A polar bear shot dead after it attacked a crew member from a cruise ship on Svalbard this summer now raises questions on whether drones could be used to check the shores before making Zodiac landings. But authorities and the cruise industry itself are skeptical.
A fast-growing number of expedition cruise ships are sailing the Arctic, and spotting a polar bear is for many a highlight of the voyage. Though cute, the polar bear is a predator and a human entering its territory could easily be considered a possible meal by the bear.
At Svalbard, Norway’s Arctic archipelago, five fatal polar bear attacks have been recorded since the 1970s.
This season, a cruise ship crew member survived with injuries after being attacked shortly after going onshore to check if a beach was safe for tourists to land. Two other crew members shot the bear just before the attack could have turned fatal.
Before Zodiac landings with tourists, guides and crew members have to make sure the surrounding areas of a beach are safe and free of polar bears. Guards go ashore after scanning the beach from the ship and zodiacs.
A challenge, though, is looking behind rocks or small elevations in the terrain.
Police Chief Inspector Espen Olsen with the Governor of Svalbard will not conclude on this summer’s attack since the incident is still under investigation. Shooting a polar bear dead is a serious case. Eye witnesses to the sight, however, have explained how the bear suddenly came running from a small vale uphill from the beach and how the attacked guard was unable to react himself.
The German cruise company Hapag-Llyod Cruises, which operates the MS Bremen said the bear was shot “in an act of self-defense” by two other guards that prepared for the tourists’ shore leave.

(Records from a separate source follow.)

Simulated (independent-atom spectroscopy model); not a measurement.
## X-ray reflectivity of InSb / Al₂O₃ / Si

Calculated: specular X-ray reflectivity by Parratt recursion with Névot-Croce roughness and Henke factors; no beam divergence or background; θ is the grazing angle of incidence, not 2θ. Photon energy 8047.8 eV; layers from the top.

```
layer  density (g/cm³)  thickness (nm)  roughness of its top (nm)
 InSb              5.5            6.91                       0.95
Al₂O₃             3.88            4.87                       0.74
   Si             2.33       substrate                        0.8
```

Initially, the group attempted to scare away the bear by making loud noises as well as firing with a signal pistol, but without effect.
The advantage of using drones
With a drone, crew members preparing for shore leaves could check a larger area and also behind hills and valleys not visible from the seaside. A hidden polar bear would be spotted from the air. Today’s drones are cheap, have good live-view cameras and can fly kilometers away.
“This is something that could be considered when new regulations for drones are made”, says Espen Olsen with the Governor’s office.
Olsen, however, underlines many arguments against using drones and says it might very well not be a good solution.
“There are several regulations coming aimed at limiting the use of drones in protected areas at Svalbard and it is not certain this is a solution that will be realized,” the Police Chief Inspector says to the Barents Observer. He also points to common EU regulations on the use of drones.
Disturbing wildlife is strictly prohibited on Svalbard.
Dangers for wildlife
Frigg Jørgensen, Executive Director of the Association of Arctic Expedition Cruise Operators (AECO) agrees with the Governor’s Office that drones should be used with caution in the context of Arctic nature and wildlife.
She tells the Barents Observer that drones should be subject to comprehensive regulations and strict oversight to avoid disturbance of local wildlife. “Drones are a relatively new technology that have recently become more available and accessible. There is limited knowledge of how the presence of drones may affect birds and animals in the Arctic region”, Frigg Jørgensen explains.
“If polar bear reconnaissance by drones becomes common or recommended practice, it would be necessary to develop detailed regulations and guidelines to ensure that drone operators show caution and consideration.”
With an office in Longyearbyen, Svalbard’s largest town, AECO aims at supporting environmental friendly and safe tourism in the Arctic.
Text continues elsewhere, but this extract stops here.